These set designs are excellent at what they aim for: letting the grandeur of nature speak for itself, something so pure and most importantly universally admired. It compliments - and sometimes compensates for - the brand’s clothes, characterised by its accessibility - both in terms of cost and style - , and by a certain naivete, playfulness. Or even whimsiness.
The landscapes evoke carefree memories and references from childhood, reinforcing the brand’s overarching sense of familiarity. Oversaturated and brightly coloured clothes and sets at his shows perfectly reflect the need for escapism but like the clothes, these sets are not particularly experimental, something that it not per se negative since it allows instead to focus on the hyper-wearability and aspirations of luxury for the modern clientele.
Cruise shows and their own set design sum up the marketing and commercial stakes of runways. They were initiated by Coco Chanel and destined solely for the super-rich elite and their trips to the tropics. These interim shows focus on the wearability and inject a must-have feeling, with collections featuring breezy fabrics and fluid shapes.
Shows for cruise collection are generally a race for the most outlandish and unusual destination, from Cuba to Marrakech through the Great Wall of China. Commercially, these mid-season collections are also the longest ones to stay in stores since they represent much larger sales targets. Hence, the enormous attention given to the scenography of these collections.

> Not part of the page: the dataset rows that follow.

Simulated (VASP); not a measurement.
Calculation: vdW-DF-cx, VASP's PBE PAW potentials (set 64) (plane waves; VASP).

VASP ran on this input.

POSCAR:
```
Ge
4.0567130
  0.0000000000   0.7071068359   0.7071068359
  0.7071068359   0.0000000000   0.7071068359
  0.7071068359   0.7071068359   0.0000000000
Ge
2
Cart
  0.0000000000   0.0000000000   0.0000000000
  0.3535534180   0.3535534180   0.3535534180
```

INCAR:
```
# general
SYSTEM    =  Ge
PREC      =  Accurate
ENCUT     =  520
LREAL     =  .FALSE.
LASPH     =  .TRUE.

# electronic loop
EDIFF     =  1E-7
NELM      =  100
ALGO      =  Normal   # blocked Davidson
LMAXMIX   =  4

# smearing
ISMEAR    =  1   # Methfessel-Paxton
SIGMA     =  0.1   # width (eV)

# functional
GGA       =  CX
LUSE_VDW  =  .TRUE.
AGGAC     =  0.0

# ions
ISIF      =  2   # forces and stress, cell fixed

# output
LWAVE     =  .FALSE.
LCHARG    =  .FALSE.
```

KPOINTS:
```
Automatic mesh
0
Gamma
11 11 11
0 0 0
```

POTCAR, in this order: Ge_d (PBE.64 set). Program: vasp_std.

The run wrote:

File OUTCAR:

Set designer Alexandre de Betak is king of marketing coups and responsible for every other show on the fashion calendar these days. His agency’s works include Jacquemus’ which we just addressed, Gucci on Hollywood Boulevard, and the Chanel shows among many others. The latter’s intricate scenography invents whole new places and strategically, it works: the Chanel supermarket, launch of the rocket adorned with interlaced Cs, and reconstruction of Paris’ roofs are easily remembered.
His office gets the bookings with the biggest budget and has several hundred shows on his portfolio. “I proposed the antithesis of what people were used to seeing. I went in and tried to make [shows] very fast, very compact, very energetic and very minimal in the sense of how many messages you put into one”.
Minimalism in the message expressed, I’ll agree. But it surely isn’t coordinated with a minimalistic style. His shows seem like a one-upmanship of the biggest. Whether or not you like his megalo-shows, there is no doubting his impact. Initially, set design was only done in-house, de Betak’s job did not actually exist 30 or so years ago.